You will definitely get a noticeable speed increase.
There are three main factors limiting your drive performance:
1) Interface Speed
I am assuming your old WD is an ATA/33 or ATA/66, providing a maximum transfer rate of 33Mbps or 66Mbps, respectively. Going to ATA/100 will of course raise your maximum transfer rate, but this may have little impact on your overall effective drive performance (I will explain why below).
There are two requirements for using ATA/100:
a) Your motherboard needs to support it. If it doesn't, your drive will run at whatever ATA rate it supports. You can purchase a separate IDE controller to fit in one of your motherboard's PCI slots if you need to.
b) As with ATA/66, you need to use an 80-conductor ribbon to connect your drive to the motherboard/controller (not the old-style 40-conductor). If you use a 40-conductor ribbon, your drive will run at ATA/33.
(note: ATA modes are backwards compatible. You can safely run an ATA/100 drive on an ATA/33 system - it will just run slower.)
The interface rate represents the maximum data rate for *cached* data. I will explain the difference in performance between cached and uncached data below. In any case, this factor will NOT account for a large fraction of your speed increase.
2) Average Seek Time
I don't know what kind of seek time your old drive has, but it's probably not as good as the seek on your new Maxtor. I don't know for certain, but I would imagine that you will probably get a 3-5% speed increase from this alone. This really depends on the specific numbers for each drive and the type of applications you run. Going from 9.5ms to 8.9ms will make a difference. Any decrease in seek time is good.
3) Spindle Speed
Whereas the interface speed indicates the maximum possible data rate over the IDE bus, the spindle speed indicates the maximum mechanical velocity of the drive platters. With a 5400 RPM drive, the platters cannot spin fast enough to saturate the IDE bus. Thus, for uncached data (which requires reading directly from the platter), the spindle speed becomes the bottleneck.
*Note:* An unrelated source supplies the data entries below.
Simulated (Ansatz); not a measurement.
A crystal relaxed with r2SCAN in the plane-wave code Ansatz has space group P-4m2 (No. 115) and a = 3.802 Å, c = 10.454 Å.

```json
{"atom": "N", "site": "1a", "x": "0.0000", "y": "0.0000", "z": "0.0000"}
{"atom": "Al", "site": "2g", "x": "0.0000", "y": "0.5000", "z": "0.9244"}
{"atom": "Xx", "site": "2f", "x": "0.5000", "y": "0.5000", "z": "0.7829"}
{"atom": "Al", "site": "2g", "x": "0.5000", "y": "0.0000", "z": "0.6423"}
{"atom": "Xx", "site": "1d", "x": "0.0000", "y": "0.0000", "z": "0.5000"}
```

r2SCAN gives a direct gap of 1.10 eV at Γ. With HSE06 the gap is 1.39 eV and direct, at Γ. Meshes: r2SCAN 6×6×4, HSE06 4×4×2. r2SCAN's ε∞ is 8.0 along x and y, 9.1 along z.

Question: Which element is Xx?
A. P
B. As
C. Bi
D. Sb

Spindle speed (in conjunction with other factors) represents the data rate of uncached data. Moving up to 7200RPMs will probably give you the most noticeable increase in speed.
Cached vs. Uncached
When an application requests many consecutive strings of data, a hard drive would normally need to seek to the requested position and read the data from the medium for each request. In order to boost performance in these situations, they add cache memory to the hard drive controller, so that an entire block of data (e.g. 2MB) is read with the first request and held on to for later requests. Thus, at each subsequent request, the drive simply retrieves the requested data from cache memory, which will be orders of magnitude faster than the amount of time it takes to mechanically actuate the drive head and wait for the rotational latency of the platter.
Because the cache is so small compared to the size of the whole drive, cached-reads will only occur a very small percentage of the time. Thus, an ATA/100 drive is only transferring at 100Mbps a fraction of the time. The larger the cache memory, the more data will be read from the cache in any given span of time, and therefore, drive performance will increase. Many larger drives (80GB and up) come in versions that have 8MB cache. Still, the drive is mostly limited by the spindle speed.
Because cache memory needs to be quick, it is very expensive. Therefore, you will pay more for a drive with an 8MB cache than one with a 2MB cache. I am not aware of any IDE drives with a cache larger than 8MB. This is probably because the cost/benefit ratio quickly drops, and it is not profitable for the manufacturer to increase cache size beyond 8MB. There are probably also logistical considerations involving the rotational speed, byte/sector/track densities, and seek times, that affect the amount of performance gain provided by a larger cache.
The most notable time that uncached performance manifests is during boot and application start. Seek time and spindle speed will have the most effect on boot times for your system and applications.
In summary, even if your motherboard is old, you should see a performance increase due to the better seek time and spindle speed. If you desire further gains, consider upgrading your motherboard to something that supports ATA/66 or higher, or consider purchasing a dedicated IDE controller.